WASHINGTON (6/26/13)--As concerns over a potential student loan debt crisis grow nationwide, Consumer Financial Protection Bureau Assistant Director and Student Loan Ombudsman Rohit Chopra examined the parallels between the student lending and mortgage markets during a Tuesday Senate Banking Committee hearing.
During the committee hearing, entitled "Private Student Loans: Regulatory Perspectives," Chopra said the issues that student loan borrowers face are similar to those that some mortgage borrowers are still dealing with, and a potential student loan crisis could impact the economy at large. Origination of non-traditional products increased in both industries in the years before the financial crisis. Chopra said higher-risk loans with high interest rates were originated as documentation requirements and other checks that ensure high-quality loans fell by the wayside.

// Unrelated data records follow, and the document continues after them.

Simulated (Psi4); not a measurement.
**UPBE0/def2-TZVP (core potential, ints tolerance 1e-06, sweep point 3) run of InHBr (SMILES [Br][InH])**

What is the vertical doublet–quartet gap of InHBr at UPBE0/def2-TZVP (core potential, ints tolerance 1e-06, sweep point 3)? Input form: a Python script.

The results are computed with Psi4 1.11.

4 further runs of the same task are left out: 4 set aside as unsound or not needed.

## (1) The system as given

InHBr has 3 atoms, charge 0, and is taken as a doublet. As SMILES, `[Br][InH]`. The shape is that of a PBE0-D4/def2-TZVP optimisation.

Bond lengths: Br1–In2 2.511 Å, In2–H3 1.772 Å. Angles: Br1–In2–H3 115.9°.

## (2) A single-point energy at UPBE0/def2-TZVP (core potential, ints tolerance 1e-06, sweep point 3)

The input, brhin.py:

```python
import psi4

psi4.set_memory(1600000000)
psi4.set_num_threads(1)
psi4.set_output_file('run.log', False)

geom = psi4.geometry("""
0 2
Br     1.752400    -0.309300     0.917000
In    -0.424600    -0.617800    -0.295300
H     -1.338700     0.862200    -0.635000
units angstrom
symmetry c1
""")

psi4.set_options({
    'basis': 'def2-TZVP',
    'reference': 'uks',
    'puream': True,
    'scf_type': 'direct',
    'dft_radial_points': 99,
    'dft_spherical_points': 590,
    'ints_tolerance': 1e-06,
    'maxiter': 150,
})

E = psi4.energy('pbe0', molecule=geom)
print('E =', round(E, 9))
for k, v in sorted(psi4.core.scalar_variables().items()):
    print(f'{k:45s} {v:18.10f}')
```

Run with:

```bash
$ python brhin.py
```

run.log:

Adding fuel to the nation's student loan market concerns is the fact that the federal student loan rate, currently capped at 3.4%, will double for future loans to 6.8% on July 1 if Congress does not take action. Legislators are reportedly working to craft a solution.
In a statement opening the hearing, Senate Banking Committee Chairman Tim Johnson (D-S.D.) urged regulators "to be vigilant in monitoring growth in the private student loan market that may result from changes to the federal student loan market."
"It is critical that regulators respond quickly to marketplace changes, and that consumer protections are safeguarded when demand rises," Johnson said.
A comprehensive CFPB student debt report released last month found that Americans hold approximately $1.1 trillion in outstanding student loan debt. Former students that find themselves without a job after graduation can run into more trouble when they cannot repay their loans, Chopra said.
"For struggling homeowners and student loan borrowers, the consequences of being unable to find an affordable repayment option are severe," Chopra told members of the banking panel. Future purchasing power, including the ability to buy a home, could be impacted by student loan debt issues, he said.
Developing a robust student loan refinancing market could help alleviate some of these issues, Chopra suggested. "Even if such a program required public funds, or sharing the costs between the public sector and the owners of the loans, the economic benefits of facilitating restructuring activity at a scale might outweigh program costs," Chopra said.
Chopra noted that the CFPB has "been continuously collaborating with financial institutions, consumers, investors, and other policymakers" to improve the student lending market. The CFPB earlier this year asked the Credit Union National Association and credit unions to help address student loan issues.
CUNA in a meeting with the CFPB said credit unions could do more to help debt-saddled grads if the maximum credit union student loan maturity of 15 years was increased.
CUNA has also suggested that giving credit unions greater leeway to work with student loan borrowers and adjust the terms of their loans, as needed, could make monthly payments more manageable for borrowers and help credit unions minimize delinquencies or even charge offs.